Boost logo

Boost :

Subject: Re: [boost] [Fibers] Performance
From: Thomas Heller (thom.heller_at_[hidden])
Date: 2014-01-16 09:27:59

On 01/16/2014 02:27 PM, Nat Goodspeed wrote:
> On Thu, Jan 16, 2014 at 7:51 AM, Giovanni Piero Deretta
> <gpderetta_at_[hidden]> wrote:
>> I think that Harmut point is that you can very well use threads for the
>> same thing. ...
>> The point of using fibers (i.e. M:N threading) is almost purely
>> performance.
> Again, for a large class of use cases, fibers and threads are not the same.
> Writing thread-safe code remains something of an art, a specialty
> within the already-rarefied realm of good C++ coding. With care, code
> review and testing, it is of course possible to produce good
> thread-safe code when you are writing it from scratch.
> But retrofitting existing single-threaded code to be thread-safe can
> be extremely costly. At this moment in history, we have a very large
> volume of existing code whose developers (perhaps unconsciously)
> relied on having exclusive access to certain in-process resources.
> Some of us do not have the option to discard it and rewrite from
> scratch.

Even in the context of a Boost.Fiber like library, you have to take
extra care to secure your data structures from concurrent access. Even
though it is not necessarily running any threads in parallel, a fiber
can suspend while being in a critical section. BTW, from our experiences
with HPX, such a behavior (suspending a user level thread while a lock
is held) is very dangerous and often leads to deadlocks.
That being said, even when you decide to use fiber with your legacy
code, the cost to make it safe is not really negligible.
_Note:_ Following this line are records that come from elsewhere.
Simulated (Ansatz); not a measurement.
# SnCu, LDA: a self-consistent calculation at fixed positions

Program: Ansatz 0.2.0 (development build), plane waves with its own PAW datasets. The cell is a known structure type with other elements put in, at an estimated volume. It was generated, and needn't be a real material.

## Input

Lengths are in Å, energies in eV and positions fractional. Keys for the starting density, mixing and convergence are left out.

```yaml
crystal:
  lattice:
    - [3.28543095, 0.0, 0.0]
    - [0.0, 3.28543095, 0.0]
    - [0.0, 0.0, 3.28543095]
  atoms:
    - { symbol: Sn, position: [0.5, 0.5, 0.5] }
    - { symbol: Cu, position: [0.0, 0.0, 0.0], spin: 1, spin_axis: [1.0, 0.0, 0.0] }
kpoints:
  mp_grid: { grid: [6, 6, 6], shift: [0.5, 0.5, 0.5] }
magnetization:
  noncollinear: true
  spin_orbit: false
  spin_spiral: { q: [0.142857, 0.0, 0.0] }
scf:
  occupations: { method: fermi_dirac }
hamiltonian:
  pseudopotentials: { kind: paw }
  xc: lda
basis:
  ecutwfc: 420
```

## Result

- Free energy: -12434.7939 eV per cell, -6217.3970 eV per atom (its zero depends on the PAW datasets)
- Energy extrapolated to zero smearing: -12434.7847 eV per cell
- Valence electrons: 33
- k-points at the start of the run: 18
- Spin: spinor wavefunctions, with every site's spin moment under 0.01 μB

> Yes, this is a subset of the possible use cases of the Fiber library.
> It is an important subset because threads provide no equivalent.
> Yes, I also want a Boost library that will concurrently process very
> large numbers of tasks, with each of a number of threads running very
> many fibers. I think the Fiber library gives us a foundation on which
> to build that support. But even with its present feature set, with
> Oliver responding to the community, it has great value. I feel
> frustrated when people dismiss the very real benefit of cooperative
> context switching as irrelevant to them.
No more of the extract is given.